I’ve recently seen and heard references to companies offshoring the task of drafting contracts. For example, this article in today’s London Times says that Rio Tinto has hired a team of Indian lawyers “to work for it on tasks such as reviewing documents and drafting contracts.”
If that means having your offshore lawyers handle hundreds of equipment-lease deals by revising an approved set of templates, that makes sense. But I wouldn’t really call that contract drafting—contract tweaking, more like.
To my mind, contracting drafting entails coming up with contract language that reflects all or a large part of a transaction. And I’m not crazy about the idea of outsourcing that task, at least when it comes to a company’s template commercial contracts. They’re sufficiently important that I’d have thought quality, rather than price, should determine who drafts them.
In that regard, here’s what I said in my April 2007 article in the New York Law Journal:
I wouldn’t want to treat an offshore [knowledge-process-outsourcing] organization, whether a captive or a vendor, as an offshore law firm. For example, having an offshoring organization draft a template contract wouldn’t play to its strengths, as offshoring organizations would most likely be subject to the problems of quality and process that generally arise when law firms serve this function.
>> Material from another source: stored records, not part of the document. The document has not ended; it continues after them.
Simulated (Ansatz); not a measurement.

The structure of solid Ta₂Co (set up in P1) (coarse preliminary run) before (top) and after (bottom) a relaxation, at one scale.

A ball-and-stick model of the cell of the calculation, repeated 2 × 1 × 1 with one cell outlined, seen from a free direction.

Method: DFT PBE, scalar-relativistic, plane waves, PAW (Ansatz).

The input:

My complaint isn’t that Indian lawyers wouldn’t do as good a job as a law firm in the home jurisdiction, wherever that might be—it’s that they, like any law firm, likely would produce work that reflects the shortcomings of mainstream contract drafting.
If you want quality, go to whoever has demonstrated a commitment to clear and rigorous contract language, as opposed to recycling traditional verbiage and perpetuating contract-drafting urban legends. That might be someone at a law firm, someone at your company, or some lone-wolf consultant.